Skip to main content

Efficient Model Inference with FP8

Introduction

FP8 is an 8-bit floating-point format that optimizes machine learning model efficiency with minimal accuracy drops. FP8 offers a higher dynamic range than INT8, making it better suited for quantizing both weights and activations. This leads to increased throughput and reduced latency while maintaining high output quality with minimal degradation. This guide provides a comprehensive overview of how to serve FP8 models.

info

FP8 is only supported by NVIDIA Ada, Hopper, and Blackwell GPU architectures.

Prerequisites

info

If you'd like to use FP8 models that have already been pre-converted by FriendliAI, you can bypass these steps and jump straight to Serving FP8 Models in Hugging Face Hub.

Before converting your models to FP8, ensure you have the following:

  • Install friendli-client package with mllib dependency to run checkpoint conversion for Multi-LoRA serving.
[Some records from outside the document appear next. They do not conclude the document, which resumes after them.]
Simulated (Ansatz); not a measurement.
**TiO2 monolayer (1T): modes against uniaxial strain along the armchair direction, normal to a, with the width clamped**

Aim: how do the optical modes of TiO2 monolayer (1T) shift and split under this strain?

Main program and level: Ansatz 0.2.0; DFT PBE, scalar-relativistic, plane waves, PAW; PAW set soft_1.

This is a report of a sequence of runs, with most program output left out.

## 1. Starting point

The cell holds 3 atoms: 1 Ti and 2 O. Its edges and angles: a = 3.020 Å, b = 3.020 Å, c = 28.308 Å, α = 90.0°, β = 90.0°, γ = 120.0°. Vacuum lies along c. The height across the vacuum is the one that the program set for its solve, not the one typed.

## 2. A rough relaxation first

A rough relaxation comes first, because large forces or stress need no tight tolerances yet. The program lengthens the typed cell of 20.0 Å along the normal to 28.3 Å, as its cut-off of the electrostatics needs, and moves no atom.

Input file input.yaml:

    pip install "friendli-client[mllib]"
  • If you want to convert and serve your own model with FP8 format, prepare the original model checkpoint.

Converting Models to FP8

Quantization Configuration

You can describe the configuration for the FP8 quantization at a YAML file (e.g., quant_config.yaml). Here’s a simplified example of what this file might contain:

quant_config.yaml
mode: fp8
device: cuda
seed: 42
quant_dtype: fp8_e4m3
offload: true
calibration_dataset:
path_or_name: abisee/cnn_dailymail:3.0.0
format: json
split: train
lookup_column_name: article
num_samples: 512
max_length: 512

This configuration specifies the quantization mode, the device to perform the quantization on, and details about the calibration dataset used for the quantization process. To apply FP8 quantization, fp8 and fp8_e4m3 should be specified at mode and quant_dtype field respectively. If you want to use another dataset for calibration, replace the values at calibration_dataset with another one. For more information about each field, refer to this guide.

info

For now, we only support E4M3 (4-bit exponent and 3-bit mantissa) encoding format.

Running Conversion

The conversion process involves quantizing your existing model to the FP8 format. This process is facilitated by specifying the model's path, the desired output directory, and the quantization configuration. Below is an example command that illustrates this conversion process:

friendli model convert \
--model-name-or-path $MODEL_NAME_OR_PATH \
--output-dir $OUTPUT_DIR \
--data-type fp16 \
--output-ckpt-file-type safetensors \
--quantize \
--quant-config-file ./quant_config.yaml

When the model checkpoint is successfully converted to FP8 format, the following files will be created at $OUTPUT_DIR.

  • config.json
  • model.safetensors
  • special_tokens_map.json
  • tokenizer_config.json
  • tokenizer.json
info

If the size of the model exceeds 10GB, multiple sharded checkpoints are generated as follows instead of a single model.safetensors.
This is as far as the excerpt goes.